Let's try this again.
A couple years back, we excitedly told you about plans for forty-eight new homes at 2012 Wharton St., immediately next door to a proposed twenty-two home project at the corner of 20th & Wharton. The latter project ran into some tough sledding at the ZBA, which inspired the developers of the former project to put their plans on hold. The twenty-two home proposal was revised and got approval from the ZBA over the summer, the large and ugly warehouse at the corner has been demolished, and construction is set to get moving in March. So naturally, the developers for 2012 Wharton St. are now looking to bring their project back from purgatory.
A reminder, this property is enormous, stretching from Wharton to Reed Street and covering more than 3/4 of an acre. It's been home to a large warehouse for as long as just about anyone can remember, housing a print shop in recent decades. The building is actively being demolished from the inside. The proposal now on the table would demolish everything on the site and replace it with forty-six homes (down from forty-eight), each home with either one or two parking spots. Here's a look at a rendering from JKRP Architects which will give you an idea of what the new homes will look like.
A few days ago, a flyer started circulating, announcing a community meeting for this project. That meeting will take place on January 14th at 6pm at Gospel Temple Baptist Church at 1327 S. 19th Street. Oddly, the flyer included 2010 Wharton St. on its agenda despite that project getting approved by the ZBA over the summer, as we already mentioned. We've since seen a revised flyer floating around on Facebook that has removed 2010 Wharton St. from the agenda.
There's another flyer being distributed which takes a decidedly less professional approach.
To be clear, the meeting on Thursday night will cover a forty-six home project, not a "95 ($600,000) Condo Complex." If you'd like to learn more about the project, we encourage you to attend the meeting on Thursday. If you've never attended a community meeting in Point Breeze, it'll surely be an eye-opening experience.
This is probably the most important development proposed in the neighborhood in last 60 years. We understand that these are boring town homes, but if the developer gets frustrated and walks away for whatever reason, Point Breeze will never reach its full potential. For so many years, two warehouses have effectively cut off Point Breeze Avenue from a swath of the neighborhood, making the community less walkable and greatly reducing the attractiveness of the commercial corridor for businesses.
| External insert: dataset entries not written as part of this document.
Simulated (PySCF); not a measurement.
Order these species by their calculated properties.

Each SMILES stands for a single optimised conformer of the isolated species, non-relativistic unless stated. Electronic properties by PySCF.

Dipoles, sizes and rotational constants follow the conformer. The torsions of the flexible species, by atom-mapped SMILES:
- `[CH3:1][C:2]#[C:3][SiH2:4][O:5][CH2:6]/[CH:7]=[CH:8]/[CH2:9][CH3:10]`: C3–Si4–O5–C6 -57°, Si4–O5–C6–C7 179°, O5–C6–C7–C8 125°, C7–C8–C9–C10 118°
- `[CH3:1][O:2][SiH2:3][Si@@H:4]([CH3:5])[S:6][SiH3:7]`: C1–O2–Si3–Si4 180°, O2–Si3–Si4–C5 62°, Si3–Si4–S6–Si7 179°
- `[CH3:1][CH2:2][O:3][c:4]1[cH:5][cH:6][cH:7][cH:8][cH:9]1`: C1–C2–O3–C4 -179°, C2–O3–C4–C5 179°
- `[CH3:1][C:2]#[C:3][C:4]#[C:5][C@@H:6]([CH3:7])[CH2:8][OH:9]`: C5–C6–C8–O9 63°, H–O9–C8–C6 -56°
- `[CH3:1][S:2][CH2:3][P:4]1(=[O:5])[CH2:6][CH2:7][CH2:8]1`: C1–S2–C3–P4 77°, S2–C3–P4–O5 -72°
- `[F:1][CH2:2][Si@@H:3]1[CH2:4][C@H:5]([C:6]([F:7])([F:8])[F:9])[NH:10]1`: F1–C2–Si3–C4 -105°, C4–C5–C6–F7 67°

To this day, the corridor still has a ton of vacancy and you can count on one hand the number of new businesses that have opened in recent memory. The conversion of these two industrial sites into residential will open Point Breeze Avenue to the neighborhood to the east, and a bunch of new residents seeking neighborhood amenities will make it more attractive for businesses to locate on the neighborhood's commercial corridor. There are those that would like for these parcels to remain industrial, but even the amateur city planners among us would agree that residential is the sensible approach here. At the meeting on Thursday, expect to hear from amateur city planners that share this opinion and others who would strongly disagree. Should be a grand old time.
Disclosure: OCF Realty, the parent company of this website, is the broker for this project. Despite the flyer, OCF has no ownership at 2012 Wharton St.